I was just five or six at the time, so I can’t really know, but Scotty’s death seemed to hollow out a space in the heart of my uncle and his family. Scotty’s older sister Christie was just a little younger than I. After Scotty they had two more girls, Tracie and Jodie. But I always sensed that the space Scotty left opened my uncle and aunt to a deeper awareness and appreciation of what mattered most. Perhaps it is what I detected in my uncle’s gaze when he would see me and I could see the love in his eyes for his brother’s son. Maybe a missing son made me more precious to him.
So many have lost so much this year around the globe. Lost loved ones, lost health, lost livelihoods. How can we celebrate Thanksgiving? We can only grieve.
Grief and gratitude, though, go together.
I play the acoustic guitar (badly). Like other acoustical instruments, guitars are hollow. It’s their particular emptiness that allows them to reverberate and amplify a vibrating string. My uncle’s voice was resonant because of his big hollow chest and throat.
Grief, if we allow it, can open us up to gratitude, and gratitude is a kind of spiritual resonance. To be grateful is to be attuned to the good around us or that has passed before us, to the blessings of fingers and children and uncles, both present and missing.

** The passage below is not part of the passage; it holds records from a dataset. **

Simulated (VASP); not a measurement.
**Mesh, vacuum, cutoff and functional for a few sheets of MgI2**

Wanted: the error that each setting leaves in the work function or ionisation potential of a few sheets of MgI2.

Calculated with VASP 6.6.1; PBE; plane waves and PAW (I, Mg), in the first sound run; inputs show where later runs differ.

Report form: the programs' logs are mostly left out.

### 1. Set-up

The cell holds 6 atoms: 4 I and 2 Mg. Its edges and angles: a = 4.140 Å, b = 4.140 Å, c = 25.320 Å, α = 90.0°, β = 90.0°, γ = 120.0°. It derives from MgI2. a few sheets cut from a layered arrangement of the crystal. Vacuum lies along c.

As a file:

To practice, gratitude is to recognize in any circumstance what is good and to allow it to reverberate in us and become amplified through us.
Joy is another kind of openness to gratitude. Like the music of major and minor chords, joy and grief are how blessings resonate in us.
I write today grateful for you and your open heart for Haiti, for how you respond both to the loss and the hope that are so rich among Haiti’s people.